How Australia can reap the benefits and dodge the dangers of the Internet of Things
20th November 2020
DOTW Winners October 2020
20th November 2020

Neil Muller

East SIG meeting host Paul Woolard opened the October virtual meeting with Frank Maher as the Zoom host. The meeting then commenced with George Skarbek presenting Q&A.

  1. I’ve recently had my Melbourne PC email successfully moved to Google G-Suite by the Office 365 Translation Team. I use Microsoft Mail and have been unable to move my Melbourne PC mail from Google G-Suite to Microsoft Mail. Another member mentioned he had the same problem. However he has not yet had his Melbourne PC email moved to G-Suite so thought the problem the member had may not be due to translation to G-Suite.
  2. George was unable to assist with this problem and there were no further questions.

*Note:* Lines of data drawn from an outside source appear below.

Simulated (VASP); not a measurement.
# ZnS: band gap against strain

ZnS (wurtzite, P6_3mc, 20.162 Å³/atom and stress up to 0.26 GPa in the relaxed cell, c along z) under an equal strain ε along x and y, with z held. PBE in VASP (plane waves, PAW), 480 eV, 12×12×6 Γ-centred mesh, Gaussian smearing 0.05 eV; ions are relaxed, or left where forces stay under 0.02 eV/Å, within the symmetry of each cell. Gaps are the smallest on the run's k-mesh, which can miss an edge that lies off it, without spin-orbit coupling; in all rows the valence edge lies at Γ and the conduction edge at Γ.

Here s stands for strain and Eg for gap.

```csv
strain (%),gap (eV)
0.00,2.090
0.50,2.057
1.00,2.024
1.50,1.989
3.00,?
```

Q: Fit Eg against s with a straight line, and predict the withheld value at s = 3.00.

The night’s first presentation was on “Virtual Backgrounds on Zoom” by Dave Botherway.

Zoom is constantly being updated so needs to be checked regularly for updates. The updates are not automatic so will need to be performed manually. Open Zoom from the Windows start menu and the Zoom home page as shown in Figure 1 opens.


Figure 1 –Zoom’s Home Window



Click on the user’s avatar at the top right corner of Zoom’s home screen and an Options window appears. (Figure 2) Select “Check for updates” in this window and if an update is available the “Zoom Update” window appears. This window gives the new version number along with the current installed version and version changes. From the “Zoom Update” window select “Update” and the progress of the update is shown as can be seen in Figure 2.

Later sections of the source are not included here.